UC San Diego
Essays on Labor Markets and Inequality
- Author(s): Gouin-Bonenfant, Emilien
- Advisor(s): Hamilton, James D
- et al.
In the first chapter, I propose a tractable model of the labor share that emphasizes the
interaction between labor market imperfections and productivity dispersion. I bring the model to
the data using an administrative dataset covering the universe of firms in Canada. As in the data,
most firms have a high labor share, yet the aggregate labor share is low due to the disproportionate
effect of a small fraction of large, extremely productive “superstar firms”. I find that a rise in the
dispersion of productivity across firms leads to a decline of the aggregate labor share in favor of
firm profit. The mechanism is that productivity dispersion effectively shields high-productivity
firms from wage competition. Reduced-form evidence from cross-country and cross-industry
data supports both the prediction and the mechanism. Through the lens of the model, rising productivity dispersion has caused the U.S. labor share to decline starting around 1990.
In the second chapter, we propose a new, systematic approach for analyzing and solving
heterogeneous-agent models with fat-tailed wealth distributions. Our approach exploits the
asymptotic linearity of policy functions and the analytical characterization of the Pareto exponent
to make the solution algorithm more transparent, efficient, and accurate with zero additional
computational cost. As an application, we solve a heterogeneous-agent model that features
persistent earnings and investment risk, borrowing constraint, portfolio decision, and endogenous
Pareto-tailed wealth distribution. We find that a wealth tax is a ”lose-lose” policy: the introduction
of a 1% wealth tax (with extra tax revenue used as consumption rebate) decreases wage by 6.5%,
welfare (in consumption equivalent) by 7.7%, and total tax revenue by 0.72%.
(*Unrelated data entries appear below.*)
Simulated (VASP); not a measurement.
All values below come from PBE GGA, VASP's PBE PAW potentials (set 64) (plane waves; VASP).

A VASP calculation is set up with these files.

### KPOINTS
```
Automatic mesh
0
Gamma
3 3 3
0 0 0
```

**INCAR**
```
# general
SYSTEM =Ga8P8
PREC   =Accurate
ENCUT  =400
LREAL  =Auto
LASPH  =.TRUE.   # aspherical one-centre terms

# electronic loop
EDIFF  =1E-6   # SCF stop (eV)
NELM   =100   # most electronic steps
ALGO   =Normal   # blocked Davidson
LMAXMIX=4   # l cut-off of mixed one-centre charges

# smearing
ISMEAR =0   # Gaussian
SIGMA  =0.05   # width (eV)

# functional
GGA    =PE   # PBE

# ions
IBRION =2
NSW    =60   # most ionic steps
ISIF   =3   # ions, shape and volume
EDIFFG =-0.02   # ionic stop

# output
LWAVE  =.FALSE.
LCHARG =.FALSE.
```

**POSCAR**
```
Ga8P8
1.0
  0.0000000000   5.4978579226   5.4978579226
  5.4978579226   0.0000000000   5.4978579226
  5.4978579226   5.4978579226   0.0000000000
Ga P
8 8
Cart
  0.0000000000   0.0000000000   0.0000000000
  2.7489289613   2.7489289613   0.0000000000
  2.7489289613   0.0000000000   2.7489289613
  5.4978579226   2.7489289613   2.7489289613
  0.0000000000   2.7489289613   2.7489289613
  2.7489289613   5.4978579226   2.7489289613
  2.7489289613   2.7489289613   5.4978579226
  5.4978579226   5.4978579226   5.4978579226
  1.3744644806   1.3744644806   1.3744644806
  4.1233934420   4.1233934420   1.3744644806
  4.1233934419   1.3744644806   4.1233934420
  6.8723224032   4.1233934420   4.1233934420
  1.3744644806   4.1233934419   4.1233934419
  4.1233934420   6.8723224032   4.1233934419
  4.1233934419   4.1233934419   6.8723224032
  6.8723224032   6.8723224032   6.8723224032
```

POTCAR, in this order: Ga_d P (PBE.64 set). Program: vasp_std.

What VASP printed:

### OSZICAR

In the third chapter, I propose a model of earnings dynamics and inequality within the
firm. The model combines a production hierarchy with a “rank order tournament” promotion
scheme. I motivate the theory by documenting three sets of facts using proprietary personnel
data. First, most of inequality within the firm is between hierarchy levels rather than within.
Second, there is on average very little upward mobility within the firm. Third, there is important
heterogeneity in earnings trajectories. The model provides a positive theory of these facts and
sheds light on the determinants of inequality within the firm.